This month has seen above-average divergence between the S&P 500 and market breadth, as measured by the daily advance-decline line. In the past month, there were seven days when the index traded higher when breadth was negative. Since 1990, only one other 20-trading-day period has seen more than seven daily divergences, and only three others have had more than five.

Historically, such divergence doesn't necessarily signal trouble. The following charts show the performance of the S&P 500 Index (the first chart shows the market-cap weighted index, and the second shows the equal-weighted index) in the year after each instance of more than five daily breadth divergences in a four-week period.
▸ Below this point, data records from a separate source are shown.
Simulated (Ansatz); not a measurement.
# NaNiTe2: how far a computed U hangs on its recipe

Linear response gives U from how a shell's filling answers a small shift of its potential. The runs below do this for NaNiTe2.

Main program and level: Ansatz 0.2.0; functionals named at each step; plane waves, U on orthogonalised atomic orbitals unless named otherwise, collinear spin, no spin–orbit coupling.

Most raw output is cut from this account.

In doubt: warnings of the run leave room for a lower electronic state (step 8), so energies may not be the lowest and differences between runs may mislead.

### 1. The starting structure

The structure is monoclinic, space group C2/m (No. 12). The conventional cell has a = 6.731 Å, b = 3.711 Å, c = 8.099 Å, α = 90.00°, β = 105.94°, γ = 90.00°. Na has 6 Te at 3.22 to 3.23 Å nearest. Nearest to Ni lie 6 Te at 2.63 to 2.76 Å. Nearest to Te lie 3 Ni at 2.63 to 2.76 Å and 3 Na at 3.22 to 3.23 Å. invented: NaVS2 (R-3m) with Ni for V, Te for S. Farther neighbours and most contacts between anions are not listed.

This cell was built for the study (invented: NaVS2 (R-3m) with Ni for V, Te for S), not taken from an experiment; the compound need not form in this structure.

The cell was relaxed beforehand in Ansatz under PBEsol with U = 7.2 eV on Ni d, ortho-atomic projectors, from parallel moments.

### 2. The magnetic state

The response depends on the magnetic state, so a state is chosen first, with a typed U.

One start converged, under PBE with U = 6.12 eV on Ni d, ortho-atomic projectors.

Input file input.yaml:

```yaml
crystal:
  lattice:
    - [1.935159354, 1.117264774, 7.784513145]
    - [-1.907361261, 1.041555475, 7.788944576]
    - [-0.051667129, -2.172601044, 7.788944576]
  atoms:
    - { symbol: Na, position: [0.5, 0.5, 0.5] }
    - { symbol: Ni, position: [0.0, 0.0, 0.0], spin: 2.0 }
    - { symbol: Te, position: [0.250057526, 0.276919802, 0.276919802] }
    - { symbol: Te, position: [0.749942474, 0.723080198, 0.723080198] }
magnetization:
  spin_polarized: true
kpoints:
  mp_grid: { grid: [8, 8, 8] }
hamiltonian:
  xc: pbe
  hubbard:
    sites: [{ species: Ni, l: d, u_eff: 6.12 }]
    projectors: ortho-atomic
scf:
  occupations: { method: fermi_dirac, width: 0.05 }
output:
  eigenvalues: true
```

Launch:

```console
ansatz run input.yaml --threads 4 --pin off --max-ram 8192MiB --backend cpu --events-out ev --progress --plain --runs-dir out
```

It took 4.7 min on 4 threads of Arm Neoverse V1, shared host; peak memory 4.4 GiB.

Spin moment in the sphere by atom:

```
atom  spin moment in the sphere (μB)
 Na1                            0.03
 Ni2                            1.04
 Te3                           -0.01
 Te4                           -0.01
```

The market-cap-weighted index was positive the following year 75% of the time, with forward one-year gains between 21% and almost 31%. The dot-com bubble of the early 2000s, one instance of a negative result, had a forward one-year loss of 19%. The equal-weighted index had positive forward one-year performance but with a wider range. Six and 12 months out, all four occurrences resulted in positive performance.

Taking a related approach, Bespoke also explored the recent performance divergence between the S&P 500 market-cap and equal-weighted indexes since 1990. The following chart shows the historical three-month performance spread for this study. The performance gap has widened to current levels or wider 10 times before, most recently in November 2023.

The following table shows the performance of both indexes the first day after each period that the three-month performance spread first widened to more than 5% in at least three months. The market-cap index was up six and 12 months later, while the equal-weighted index was higher nine out of 10 times in the following months and all 10 times one year later. There was no trend of consistent outperformance between the two indexes. Six and 12 months later, the market-cap weighted index outperformed and underperformed an equal number of times. The current breadth divergence has plenty of precedents, with forward returns being more bullish than bearish following similar instances.

As markets continue to push all-time highs, it is important to incorporate dynamically risk-managed investment strategies that can adapt to changing market conditions as the changes are reflected in asset prices. This is especially important if the longer-term move on weak breadth fails or any future breakout lacks momentum.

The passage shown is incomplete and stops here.